Have I lost my edge?

be boldI have been called nice – a lot – frequently. I know people mean well, but nice can be…er, well…nice. It is so fluffy, so sweet, so damning with faint praise.  There is no bite in nice – and that is precisely the point. Nice is toothless and gummy. It leaves no marks.

Nice lacks gravitas. There is no substance, and good God, it is certainly perceived as the antithesis of power and strength.

As a child, my father called me the “one with balls” and my younger sister was described as “damn nice.” At the time, I inwardly howled, “But I am nice, too.” I thought I could be both.

Nice suggests an agreeability that supersedes opinion, choice, and preference because you are not rocking the boat or creating havoc. Nice is bland, it is the vanilla ice cream of characteristics.

Synonyms for the word “nice” are pleasant, enjoyable, good, kind, polite, agreeable, fine, and even lovely, amusing, and wonderful. Well, those last three nailed it, I am nice!

Maybe this word isn’t so bad after all. Perhaps, I need to begin a major advertising campaign with some leathered and lathered-up hairy rocker proudly screeching that he is N-I-C-E – complete with some pelvic thrust action to accentuate the point. The word “nice” definitely needs a spin doctor, a make-over, or a comeback story after going rogue. Because, truth be told, there is still a bit of saccharine aftertaste with the word “nice.”

Truly, we don’t take nice very seriously. These days, nice is no longer an accolade. It feels like more of a fallback position when you have little to say about a seemingly inoffensive person. See…we’re back to vanilla ice cream.

Or are we?

Does it take guts to be nice in this world of me, me, me, and what-about-me?  If the flip side of nice is unpleasant, unappealing, disgusting, disagreeable, unkind, and nasty, do I want to punish “nice” for its seemingly toothless innocuousness? Does “nice” simply have a bad rep or, more pointedly, can “nice” have a mouthful of teeth but choose not to bare them – or, at the very least, choose not to draw blood with them?

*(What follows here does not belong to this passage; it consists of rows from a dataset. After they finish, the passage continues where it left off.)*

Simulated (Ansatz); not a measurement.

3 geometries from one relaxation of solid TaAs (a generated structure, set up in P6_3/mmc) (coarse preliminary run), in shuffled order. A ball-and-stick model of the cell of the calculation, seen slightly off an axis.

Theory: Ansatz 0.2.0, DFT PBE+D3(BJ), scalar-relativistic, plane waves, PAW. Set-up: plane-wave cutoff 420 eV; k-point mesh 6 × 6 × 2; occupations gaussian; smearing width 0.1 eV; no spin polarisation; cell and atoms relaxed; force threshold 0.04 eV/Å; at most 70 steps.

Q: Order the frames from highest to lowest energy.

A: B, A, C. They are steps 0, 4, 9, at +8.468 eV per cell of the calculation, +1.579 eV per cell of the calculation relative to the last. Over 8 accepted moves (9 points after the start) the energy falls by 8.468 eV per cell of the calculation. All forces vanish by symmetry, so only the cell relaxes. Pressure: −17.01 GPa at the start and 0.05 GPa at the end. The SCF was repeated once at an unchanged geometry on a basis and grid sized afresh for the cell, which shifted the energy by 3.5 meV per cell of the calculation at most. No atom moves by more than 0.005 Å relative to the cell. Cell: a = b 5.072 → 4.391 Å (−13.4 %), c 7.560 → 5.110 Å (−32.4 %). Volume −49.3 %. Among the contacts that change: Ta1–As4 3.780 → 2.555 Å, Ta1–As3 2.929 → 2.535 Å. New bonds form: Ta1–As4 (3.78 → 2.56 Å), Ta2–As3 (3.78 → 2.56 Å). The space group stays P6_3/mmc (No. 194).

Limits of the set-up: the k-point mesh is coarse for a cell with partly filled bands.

Perhaps, it’s time to rethink “nice.” We love Jimmy Stewart; his movie portrayals are often the King of Nice. Think of “It’s a Wonderful Life”…we all still get a little misty-eyed at the big ending filled with niceness, no matter how many times we have seen the movie.

We love hearing stories of someone who out of the goodness of their heart helps another person in distress. And hey, doesn’t that count as nice? There is the neighbor who helps you rescue your snickering, laser-eyed cat from a tree top named Olympus, or the individual who picks up the apples that are merrily rolling down the aisle of the Piggly-Wiggly before taking out the oncoming shopper and sending her sliding into baked goods. Whether small or large, these heart-driven, happy-to-help gestures of kindness are nice.

In a world where human decency often takes a back seat to greed and power, it can take guts to be nice. If you are engaged with the world and not a two-dimensional being, nice requires caring, consideration, and thoughtfulness.

If I can be authentic, speak my truth without taking any heads, and still be kind, courteous, and peaceful, have I lost my edge or has my edge become more refined?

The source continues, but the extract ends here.